As a triathlete, I’m always reading about how important it is to use proper form in running, swimming and biking. And of course similar advice is routinely handed out in every other sport as well. But all this advice needs to be taken with a big ol’ grain of salt (see previous post on same theme). Here’s why:
In mathematics there’s something called the “traveling salesman problem,” which is really very simple. Imagine 4 cities spread out on a map, various distances away from each other. The question is, what route should you take so that you visit each of those cities, yet travel the least distance possible?

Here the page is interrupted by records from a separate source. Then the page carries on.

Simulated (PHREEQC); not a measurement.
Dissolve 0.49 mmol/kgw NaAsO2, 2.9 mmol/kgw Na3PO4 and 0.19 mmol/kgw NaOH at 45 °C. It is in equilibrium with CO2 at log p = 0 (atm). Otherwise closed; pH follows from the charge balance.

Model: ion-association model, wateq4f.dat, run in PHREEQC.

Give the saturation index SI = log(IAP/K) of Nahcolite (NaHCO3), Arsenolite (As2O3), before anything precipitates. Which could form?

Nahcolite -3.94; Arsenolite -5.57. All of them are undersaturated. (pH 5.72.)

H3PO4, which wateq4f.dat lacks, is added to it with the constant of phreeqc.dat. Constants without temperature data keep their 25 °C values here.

When there are only four cities, it’s easy to solve. But once you start to expand the number of cities, it quickly gets very difficult – with only 25 cities, there are so many possible routes that a computer measuring one million per second would still take 9.8 billion years to search through them all. (I get this from Peter Coveney and Roger Highfield, Frontiers of Complexity [1995], a thrilling and mind-blowing book that I highly recommend to anyone interested in such things).
Mathmaticians call this kind of problem an NP Problem – one that is not solveable in “polynomial time.” There are a number of real world and mathematical problems that manifest this quality of seeming relatively simple to solve, yet which quickly spiral into unmanageable dimensions as you add more factors. (Among them is the problem of factoring very large numbers, which is what modern encryption is based on and why it is currently unbreakable through brute force mathematical attacks. It’s easy to multiply a bunch of prime numbers together and get the product, but it turns out it’s next to impossible to reverse the process.)
Anyway, I think about this whenever someone starts lecturing about “proper form.” Imagine that you are engineer trying to figure out the most efficient way to move human limbs through water for swimming, or across the ground for running, or through space for kicking, batting, throwing, or whacking golf balls. You have to take into account the particularities of the specific human body you are looking at:
- The size (and possibly strength, flexibility and density) of each bone that is involved in that movement (for many movements, that would be every major bone in the body)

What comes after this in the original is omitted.